This morning I finished Stephen Greenblatt’s Renaissance Self-Fashioning. I had intended to move through it fairly rapidly. Instead, I ended up reading it with some care, savoring the quotations (especially, in retrospect, Spencer) and taking way too long with the thing. The construction of the book was impressive. I suppose that it was out of the ordinary in 1980 to mention Clifford Geertz as a methodological inspiration for a book on Renaissance literature, but discounting this, Greenblatt restrains himself from ‘theory’ for the whole, wonderful, first chapter. The second chapter, ‘the word of god in the age of mechanical reproduction’ makes elegant mention of Foucault, Freud and Benjamin in the space of ten pages. (Of course, the name of the chapter is Benjamin: can it be anything but a profound coincidence that ‘word of god’ and ‘work of art’ are so sonically similar?) Later in the book we get casual references to Lacan and Deleuze. The ease of all this is pleasant. Lacan’s
It is hard to put myself in a place where the story he tells of individuality molded and fashioned at every turn not so much by itself as by Power is a depressing or discouraging one. Perhaps it’s too familiar.

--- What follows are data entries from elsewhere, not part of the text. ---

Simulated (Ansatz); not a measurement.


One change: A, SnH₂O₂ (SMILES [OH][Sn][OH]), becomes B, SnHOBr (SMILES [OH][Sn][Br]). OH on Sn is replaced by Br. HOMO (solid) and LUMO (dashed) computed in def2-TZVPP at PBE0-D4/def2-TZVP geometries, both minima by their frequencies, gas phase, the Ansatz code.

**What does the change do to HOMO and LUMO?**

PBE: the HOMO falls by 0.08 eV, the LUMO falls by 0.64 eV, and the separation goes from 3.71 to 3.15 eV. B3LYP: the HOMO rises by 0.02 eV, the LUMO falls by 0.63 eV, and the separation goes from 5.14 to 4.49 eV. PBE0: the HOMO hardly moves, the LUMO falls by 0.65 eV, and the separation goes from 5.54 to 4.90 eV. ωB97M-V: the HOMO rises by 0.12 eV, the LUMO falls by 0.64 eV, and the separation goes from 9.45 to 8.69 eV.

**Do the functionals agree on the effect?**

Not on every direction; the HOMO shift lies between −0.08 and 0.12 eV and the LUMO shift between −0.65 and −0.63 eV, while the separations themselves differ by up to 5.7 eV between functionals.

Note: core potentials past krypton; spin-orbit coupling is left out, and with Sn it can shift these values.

Still, the thing passes the first test for me of a good scholarly work on literature: it makes me think I should read more Elizabethan literature. Especially Spencer and Marlow. Ever since, some time ago, I read William James’ Varieties of Religious Experience, I’ve had in the back of my head that Foxe and some of the other early protestants would be fascinating. No doubt a crazy idea, that the texts themselves would disabuse me of fast. At any rate, I understand now why people were excited by ‘New Historicism:’ it could claim this book as its own.